Re: Gutenberg DTDs

by "Frank Boumphrey" <bckman(at)ix.netcom.com>

 Date:  Mon, 21 Feb 2000 14:33:21 -0500
 To:  "Terence de giere" <terence(at)humanfactors.com>
 Cc:  <hwg-gutenberg-dtds(at)hwg.org>, <hwg-gutenberg(at)hwg.org>
 References: 
  todo: View Thread, Original
Thanks foryour email. I am cc'ing the reply to the gutenberg lists

> 1. DTD
> A week or so ago I downloaded the gutbook1.dtd and the bookfrag DTD

That is rather embaracing! I'm glad you discovered it before we decided to
'gel' the DTD's

I have added a declaration for pubinfo!

<!ELEMENT pubinfo (#PCDATA|para|line %inline.class;)*>
<!ATTLIST pubinfo
  %stdatts;
>

>
> 2. ENTITIES
> If we were to add the XHTML entity references for character sets to these
> DTD's do we have some rule as to the use of certain characters

we do not have a policy on entities just yet. All gutenberg files are meant
to be in 125 ASCII. There are several good reasons why we should not support
'typographic' quotation marks, but for now I think we need to stick to plain
double and single quotation marks.

As we start marking up foreign books though we are definatly going to have
to address this issue.

> 3. HOW WERE THE ORIGINAL E-TEXTS GENERATED?

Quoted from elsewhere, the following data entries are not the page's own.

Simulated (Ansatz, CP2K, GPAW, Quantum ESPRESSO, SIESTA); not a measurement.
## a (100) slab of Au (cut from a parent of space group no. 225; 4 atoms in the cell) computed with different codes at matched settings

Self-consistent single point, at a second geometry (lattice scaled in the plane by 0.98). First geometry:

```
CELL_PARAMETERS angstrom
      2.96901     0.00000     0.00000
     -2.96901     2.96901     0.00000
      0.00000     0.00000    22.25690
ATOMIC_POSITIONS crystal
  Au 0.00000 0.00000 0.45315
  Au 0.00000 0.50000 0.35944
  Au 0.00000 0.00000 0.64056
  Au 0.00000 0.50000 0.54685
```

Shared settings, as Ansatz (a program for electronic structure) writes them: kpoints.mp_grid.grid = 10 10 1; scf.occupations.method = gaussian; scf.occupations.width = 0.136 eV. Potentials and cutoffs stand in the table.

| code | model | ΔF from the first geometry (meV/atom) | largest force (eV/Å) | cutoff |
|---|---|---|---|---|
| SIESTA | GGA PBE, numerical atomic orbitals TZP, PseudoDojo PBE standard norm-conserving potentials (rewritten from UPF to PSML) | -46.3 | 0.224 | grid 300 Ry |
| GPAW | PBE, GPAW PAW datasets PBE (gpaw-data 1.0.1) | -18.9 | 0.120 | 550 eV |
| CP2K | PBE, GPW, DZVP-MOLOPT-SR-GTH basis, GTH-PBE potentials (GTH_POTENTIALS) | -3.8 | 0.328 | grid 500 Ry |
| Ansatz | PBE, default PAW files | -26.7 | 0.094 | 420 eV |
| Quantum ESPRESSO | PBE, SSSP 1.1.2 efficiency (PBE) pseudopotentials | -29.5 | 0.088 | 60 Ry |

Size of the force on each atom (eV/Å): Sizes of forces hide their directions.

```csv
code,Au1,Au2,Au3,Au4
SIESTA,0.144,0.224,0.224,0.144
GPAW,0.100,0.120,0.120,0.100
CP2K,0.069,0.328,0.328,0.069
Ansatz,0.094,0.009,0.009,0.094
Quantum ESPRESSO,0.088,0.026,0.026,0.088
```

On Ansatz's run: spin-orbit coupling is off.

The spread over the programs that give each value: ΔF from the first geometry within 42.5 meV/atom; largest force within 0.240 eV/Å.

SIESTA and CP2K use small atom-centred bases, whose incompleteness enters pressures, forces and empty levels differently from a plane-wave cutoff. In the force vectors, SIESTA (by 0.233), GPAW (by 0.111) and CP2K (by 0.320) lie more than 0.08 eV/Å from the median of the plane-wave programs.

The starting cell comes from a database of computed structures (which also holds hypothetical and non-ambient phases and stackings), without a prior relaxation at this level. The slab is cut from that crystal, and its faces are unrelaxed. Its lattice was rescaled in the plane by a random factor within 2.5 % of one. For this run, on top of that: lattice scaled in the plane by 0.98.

this is out of our hands. Project Gutenberg sets the policys here. All books
are meant to be proffed, although I have noticed there is a wide discrepency
in the accuracyof the proff reading:>)

They have a lot of information on this on their site.

> 4. PREPARATION OF TEXTS

Our web site lays out some guide lines. Most Gutenberg etexts have a double
line break with the paragraph. Although I have developed several scripts for
handling many problems, in the end one has to go in and clean up the
document manually :>(

> 5. VERSIONS XML and/or XHTML
> Do we want both an XML and XHTML version of each book? The latter will
more
> accessible to more people, at least for a number of years to come.


the choice is yours! In fact I am working on a script to convert our DTD's
to XHTML, but it will not be ready for some time. Murray Altheim is also
working on a DTD that combines XHTML with other markup.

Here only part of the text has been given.